Don’t wash a cat, or your keyboard, either: I will never EVER forget this sysadmin lesson.

Mohammad R. Tayyebi
4 min readDec 7, 2023

I really appreciate those clean system administrators who don’t bring their executables to home and I try to be one. So I do obsessive stuff, such as routine checkups of directories and configurations, cleaning my table everyday, and washing my keyboard.

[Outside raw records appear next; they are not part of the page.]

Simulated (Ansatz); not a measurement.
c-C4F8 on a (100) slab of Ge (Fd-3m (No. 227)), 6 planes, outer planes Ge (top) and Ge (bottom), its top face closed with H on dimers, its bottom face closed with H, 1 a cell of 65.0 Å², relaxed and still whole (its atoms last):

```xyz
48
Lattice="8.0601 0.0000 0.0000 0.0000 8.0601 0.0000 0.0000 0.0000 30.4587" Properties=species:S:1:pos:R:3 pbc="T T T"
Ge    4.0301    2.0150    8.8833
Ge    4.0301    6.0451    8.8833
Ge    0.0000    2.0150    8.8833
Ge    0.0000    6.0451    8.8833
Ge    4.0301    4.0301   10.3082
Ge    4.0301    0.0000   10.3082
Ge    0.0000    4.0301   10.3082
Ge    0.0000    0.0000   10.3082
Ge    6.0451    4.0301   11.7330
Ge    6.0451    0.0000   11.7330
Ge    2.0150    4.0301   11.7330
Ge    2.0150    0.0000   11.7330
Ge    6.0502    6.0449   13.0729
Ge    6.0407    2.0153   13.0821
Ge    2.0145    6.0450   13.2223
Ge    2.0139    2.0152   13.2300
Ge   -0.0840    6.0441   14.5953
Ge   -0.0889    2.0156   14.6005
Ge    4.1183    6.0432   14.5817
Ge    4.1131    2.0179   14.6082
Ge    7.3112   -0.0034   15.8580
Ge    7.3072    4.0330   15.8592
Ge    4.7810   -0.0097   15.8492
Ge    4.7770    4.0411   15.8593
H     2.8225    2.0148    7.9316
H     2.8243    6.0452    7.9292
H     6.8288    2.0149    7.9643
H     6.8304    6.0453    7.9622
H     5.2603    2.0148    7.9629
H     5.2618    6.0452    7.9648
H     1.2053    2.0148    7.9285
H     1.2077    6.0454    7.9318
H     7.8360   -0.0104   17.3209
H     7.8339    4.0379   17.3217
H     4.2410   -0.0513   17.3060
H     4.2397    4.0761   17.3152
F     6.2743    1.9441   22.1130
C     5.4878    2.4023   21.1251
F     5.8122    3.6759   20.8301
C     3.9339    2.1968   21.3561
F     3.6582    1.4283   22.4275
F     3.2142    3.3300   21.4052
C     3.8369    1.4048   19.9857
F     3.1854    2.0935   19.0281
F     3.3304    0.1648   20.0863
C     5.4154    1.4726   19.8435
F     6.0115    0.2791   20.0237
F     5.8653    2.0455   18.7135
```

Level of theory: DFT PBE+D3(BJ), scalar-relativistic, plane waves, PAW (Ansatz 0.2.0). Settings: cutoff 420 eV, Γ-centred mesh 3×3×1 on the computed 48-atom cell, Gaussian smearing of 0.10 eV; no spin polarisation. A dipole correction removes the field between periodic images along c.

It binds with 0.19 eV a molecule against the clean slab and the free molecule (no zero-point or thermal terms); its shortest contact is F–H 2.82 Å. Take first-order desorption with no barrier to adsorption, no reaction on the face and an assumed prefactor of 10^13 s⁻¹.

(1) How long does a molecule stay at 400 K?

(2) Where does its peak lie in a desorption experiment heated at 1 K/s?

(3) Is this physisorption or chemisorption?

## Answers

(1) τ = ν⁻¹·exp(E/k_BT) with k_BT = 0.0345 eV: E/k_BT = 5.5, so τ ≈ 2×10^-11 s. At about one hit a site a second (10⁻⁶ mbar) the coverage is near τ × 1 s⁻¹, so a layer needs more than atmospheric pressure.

Keyboard peaces in a liquid cleaner

So I wash (really I do) my keyboard each couple of months. And I did last week. It has simple steps: plug buttons out, put them in a jar containing cleaners, let them dry, and put them in their places. Would be nice to put all those peaces in rice to fasten this process. But believe me, there are still risks; not for your beloved keyboard, but for those servers which you are administrator of!

What happened to me?

I was configuring a safe directory for those CI/CD stuff to be editable by default user ubuntu. I had to enter a command to change ownership of files and directories inside a project folder. Everybody knows how to do that yeah? Simply by entering sudo chown usr:grp ../dir, machine will immediately start the progress if the commander user is a sudoer. Linux is a suicide warrior. Mistakenly I entered sudo chown usr:grp / instead of sudo chown usr:grp *! Why? I was looking at my keyboard not the monitor at the time… And that was something wrong with that. Number pad peaces where physically in a wrong order. This was a awkward behavior, which I don’t do everyday. I use Shift + 8 to add an asterisk.

I pressed Ctrl + C multiple times, after a second, which it was too late for a forty and some cores machine writing NVMe disks.

I was in a mess. My user account was useless. sudo was not working due to insufficient permissions.

But there was still some hope. Business files are stored on another RAID partitions on another SSD drives which are mounted on system startup. So In worst case scenario, I had to reinstall the OS from images stored on the network disk which comes with dedicated servers in your purchase from OVH Data Centers.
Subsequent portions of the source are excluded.